Microsoft Releases Office Binary Formats
Microsoft has released documentation on their Office binary formats. Before jumping up and down gleefully, those working on related open source efforts, such as OpenOffice, might want to take a very close look at Microsoft's Open Specification Promise to see if it seems to cover those working on GPL software; some believe it doesn't. stm2 points us to some good advice from Joel Spolsky to programmers tempted to dig into the spec and create an Excel competitor over a weekend that reads and writes these formats: find an easier way. Joel provides some workarounds that render it possible to make use of these binary files. "[A] normal programmer would conclude that Office's binary file formats: are deliberately obfuscated; are the product of a demented Borg mind; were created by insanely bad programmers; and are impossible to read or create correctly. You'd be wrong on all four counts."

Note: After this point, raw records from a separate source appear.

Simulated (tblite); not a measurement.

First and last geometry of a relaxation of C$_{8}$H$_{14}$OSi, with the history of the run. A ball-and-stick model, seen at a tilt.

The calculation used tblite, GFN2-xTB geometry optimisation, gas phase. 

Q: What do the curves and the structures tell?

I would like to point out another good option Joel doesn't have on his list. It's a software called OfficeWriter, from a company named SoftArtisans in Boston. When I last checked/worked there, it was capable of generating Excel and Word docs on the server, and I believe Powerpoint was probably coming relatively soon. Creating a product that can write office documents isn't quite as impossible in terms of labor as Joel is saying.... but it's still way beyond any hobby project. Plus, he is suggesting that you use Excel automation or the like through scripts to create documents on the server, which is a decent suggestion, if you want Excel or Word to constantly crash and lock up your server, and you enjoy rebooting them every day. If you want to do large scale document generation on a server you are going to need something like Officewriter. -Vosotros/Matt
RTFA. That's in the FAQ. Yes they are.
In other words - if you do something related to a spec that isn't covered, it isn't covered. How could it be any different?!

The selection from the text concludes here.